Third report in as many weeks comprehensively dismisses variability as obstacle to wind energy deployment

(BWEA) The third report in as many weeks to dismiss variability as an obstacle to large scale deployment of wind energy was published today by a coalition of environmental NGO’s. BWEA, the UK ’s leading renewable energy trade association, welcomed the findings of ‘Managing Variability’, which resonate with the conclusions of two other independent studies published in June this year by National Grid, and earlier in July by Poyry.

As strong evidence accumulated from grid operators across Europe that it is within existing technical capabilities to manage input from wind farms in real time, the report noted that “thermal plant breakdowns generally pose more of a threat to the stability of electricity networks than the relatively benign variations in the output of wind plant.” The report also noted that “contributions of up to 40% or more of electricity consumption can be managed with quantifiable – and modest - ‘variability costs’.”

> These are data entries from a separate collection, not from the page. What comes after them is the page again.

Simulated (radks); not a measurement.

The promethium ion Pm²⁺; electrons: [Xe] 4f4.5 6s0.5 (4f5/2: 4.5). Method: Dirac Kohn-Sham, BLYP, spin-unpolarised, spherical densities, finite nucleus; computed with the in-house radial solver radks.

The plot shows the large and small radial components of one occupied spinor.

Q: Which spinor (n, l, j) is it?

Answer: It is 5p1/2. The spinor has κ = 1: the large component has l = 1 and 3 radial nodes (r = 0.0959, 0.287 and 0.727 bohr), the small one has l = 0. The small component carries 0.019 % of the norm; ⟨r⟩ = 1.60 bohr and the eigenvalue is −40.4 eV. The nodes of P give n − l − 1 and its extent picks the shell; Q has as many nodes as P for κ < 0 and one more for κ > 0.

Maria McCaffery, BWEA Chief Executive, said: “For some years now BWEA has been saying that managing variability is neither a major technological challenge, nor is it set to significantly impact consumer bills. In fact, added renewable energy capacity on the system will ensure against fossil fuel price volatility.”

The report quantified the total costs of variability to the electricity consumer at just £2 per MWh or 2% on electricity bills at penetration levels of 20%, with cost at £5 to £7 per MWh at deployment levels of 40%. The report also looks at further mitigating these costs by having increased demand-side management, as well as smart and super grid integration.

“This report is the final nail in the coffin of the myth of intermittency. We now need to move on and do more to have increased amounts of wind energy on the system, in as short a time as possible. As a source of energy wind is free and manageable. Integration costs will be more then offset by insuring ourselves from the inevitable rises in fossil fuel prices, and we could be looking at net savings as we deploy more wind,” concluded McCaffery.

BWEA is the trade and professional body for the UK wind and marine renewables industries. Formed in 1978, and with 509 corporate members, BWEA is the leading renewable energy trade association in the UK . Wind has been the world's fastest growing renewable energy source for the last seven years, and this trend is expected to continue with falling costs of wind energy and the urgent international need to tackle CO2 emissions to prevent climate change.

The report ‘Managing Variability’ is published by WWF-UK, RSPB, Greenpeace UK and Friends of the Earth EWNI.

Two reports covering wind variability and grid integration published in June and July 2009 are The National Grid document “Operating the system beyond 2020” and the Poyry report “Impact of intermittency: How wind variability could change the shape of the British and Irish electricity markets”.